While I'm jumping the gun as the official 4.2.6 announcement and
tarball hasn't come, thanks to everyone who reported bugs, provided or
verified fixes, or otherwise help nudge NTP towards its first major
release in three years.
I have uploaded x86 Windows binaries for 4.2.6 to my website.
Regarding CVE-2009-3563 patched yesterday [1], versions of 4.2.4
through p7 are vulnerable, as are all versions of 4.2.5. The fix
first appears in 4.2.4p8 and 4.2.6. The crux of the bug was
responding to mode 7 responses with an error response. When triggered
between two ntpd servers, or in some cases with a single server
talking to itself, the ntpd processes would run away transmitting
packets and logging a message for each as fast as conditions
permitted, until something dropped a packet. When I first reproduced
it, syslog helpfully collapsed a quarter-million identical log lines
into one for me.
Cheers,
Dave Hart
[1] http://support.ntp.org/bin/view/Main/SecurityNotice#DoS_attack_from_certain_NTP_mode
Thanks to Robin and Dmitri for finding and reporting the problem!

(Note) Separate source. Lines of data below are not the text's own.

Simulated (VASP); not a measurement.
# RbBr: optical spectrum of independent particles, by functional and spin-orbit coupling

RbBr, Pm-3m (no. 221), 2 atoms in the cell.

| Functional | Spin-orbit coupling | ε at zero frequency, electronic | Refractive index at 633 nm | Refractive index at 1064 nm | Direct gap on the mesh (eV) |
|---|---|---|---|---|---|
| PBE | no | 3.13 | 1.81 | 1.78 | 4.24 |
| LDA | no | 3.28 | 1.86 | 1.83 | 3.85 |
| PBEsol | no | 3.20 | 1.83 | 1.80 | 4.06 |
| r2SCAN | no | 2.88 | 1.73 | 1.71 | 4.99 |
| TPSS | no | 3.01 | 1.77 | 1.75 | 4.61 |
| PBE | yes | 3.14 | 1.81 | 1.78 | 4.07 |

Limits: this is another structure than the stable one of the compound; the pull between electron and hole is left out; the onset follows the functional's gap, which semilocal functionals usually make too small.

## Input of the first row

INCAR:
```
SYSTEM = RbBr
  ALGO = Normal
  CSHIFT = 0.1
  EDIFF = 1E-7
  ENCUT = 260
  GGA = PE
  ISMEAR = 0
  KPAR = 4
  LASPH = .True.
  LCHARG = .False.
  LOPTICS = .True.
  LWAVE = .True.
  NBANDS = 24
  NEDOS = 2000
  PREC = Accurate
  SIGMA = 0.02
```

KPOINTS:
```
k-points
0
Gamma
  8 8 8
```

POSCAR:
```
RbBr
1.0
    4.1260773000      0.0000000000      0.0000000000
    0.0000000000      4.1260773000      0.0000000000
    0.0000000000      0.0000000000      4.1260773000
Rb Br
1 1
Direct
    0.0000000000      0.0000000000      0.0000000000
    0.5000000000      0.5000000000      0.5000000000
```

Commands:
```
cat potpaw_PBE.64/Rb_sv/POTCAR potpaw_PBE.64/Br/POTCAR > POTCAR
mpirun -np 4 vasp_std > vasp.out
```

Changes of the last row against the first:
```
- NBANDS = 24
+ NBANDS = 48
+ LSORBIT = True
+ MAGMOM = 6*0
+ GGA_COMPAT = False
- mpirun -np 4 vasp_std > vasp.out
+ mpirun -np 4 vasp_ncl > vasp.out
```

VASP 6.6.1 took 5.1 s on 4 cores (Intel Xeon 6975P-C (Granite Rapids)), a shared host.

Thanks for that, Dave. Those binaries are running apparently correctly on
the five PCs where I've loaded them - Windows 2000 Server, Windows XP and
Windows-7 with GPS/PPS, Windows XP and Windows Vista with LAN sync.
Cheers,
David
Hi.
Can you confirm (or otherwise) the baudrate I need to set my GPS16LVC
to, to work correctly with Dave Hart's binaries on Windows? I know the
default NMEA rate is 4800 (I think) but I want to be sure on this, if
just to remove one variable for the next stage of my master plan. Once
I've found a "happy place" to site the GPS receiver itself.
Also, how do all the various binaries in the serialpps-yyyymmdd.zip
files work together, or have I missed a document download somewhere?
The patched NTPD binaries continue to work OK lan/wan synched at the
moment.
Cheers.
Dave Baxter.
Dave,
I have my GPS18 LVCs set to 4800 baud for Dave Hart's Windows version. I
don't know whether they will work with NTP at other rates.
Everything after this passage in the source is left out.